JERUSALEM (Dec. 27)
The Cabinet decided today not to appoint a commission of inquiry to reopen the Lavon affair as requested by former Prime Minister David Ben-Gurion.
It is understood that no vote was taken. Instead, Premier Levi Eshkol followed the procedure whereby any proposal before the cabinet required support of at least four Ministers to be included on the agenda. The proposal–which would have probed the responsibility of the ten-year-old security mishap–was presented by Justice Minister Dov Joseph and was supported only by Housing and Development Minister Yosef Almogi. Failing to receive the required minimum, the proposal was not included in the agenda.
Anticipating that the Government would not reopen the inquiry, Mr. Ben-Gurion had said that he would nevertheless bring the matter up before the Mapai convention scheduled for February and that he would publish the new material which he submitted to the Justice Minister on the case after getting censorship clearance.
The Cabinet heard a report by Chief of Staff Yitzhak Rabin on details of the incident on Mount Scopus last Wednesday in which three Israeli border patrolmen were wounded by Jordanian gunfire while guarding a group of Arab women who were permitted by the Israeli authorities to harvest an olive grove in the Israeli enclave.
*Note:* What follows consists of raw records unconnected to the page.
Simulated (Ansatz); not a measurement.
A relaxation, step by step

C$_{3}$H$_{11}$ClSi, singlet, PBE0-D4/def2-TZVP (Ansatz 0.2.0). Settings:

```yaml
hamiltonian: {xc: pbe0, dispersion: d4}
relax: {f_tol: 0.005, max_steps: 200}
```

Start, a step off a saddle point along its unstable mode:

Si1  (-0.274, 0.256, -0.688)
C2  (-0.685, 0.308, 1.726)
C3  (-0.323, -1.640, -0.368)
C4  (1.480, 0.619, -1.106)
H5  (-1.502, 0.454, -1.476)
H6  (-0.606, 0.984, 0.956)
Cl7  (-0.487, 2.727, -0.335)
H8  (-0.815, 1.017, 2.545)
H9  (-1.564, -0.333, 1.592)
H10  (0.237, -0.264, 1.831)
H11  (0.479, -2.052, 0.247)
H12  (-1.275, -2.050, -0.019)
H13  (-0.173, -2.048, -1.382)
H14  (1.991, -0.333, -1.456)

Prime Minister Eshkol reported to the Cabinet on his meeting with Gen. Odd Bull, chief of staff of the United Nations Truce Supervision Organization in which the Premier told the UN official that the Israel Government took “a grave view” of the incident and that the “deliberate attack greatly increased tension on the border at a season of particular significance to the Christian world.”
It is under stood that the Premier stressed to Gen. Bull that the harvesting of the olives had been allowed by the Israel authorities as a humanitarian gesture at the request of the United Nations and that the United Nations ought to react to the shooting. Gen. Bull expressed his regrets at the incident.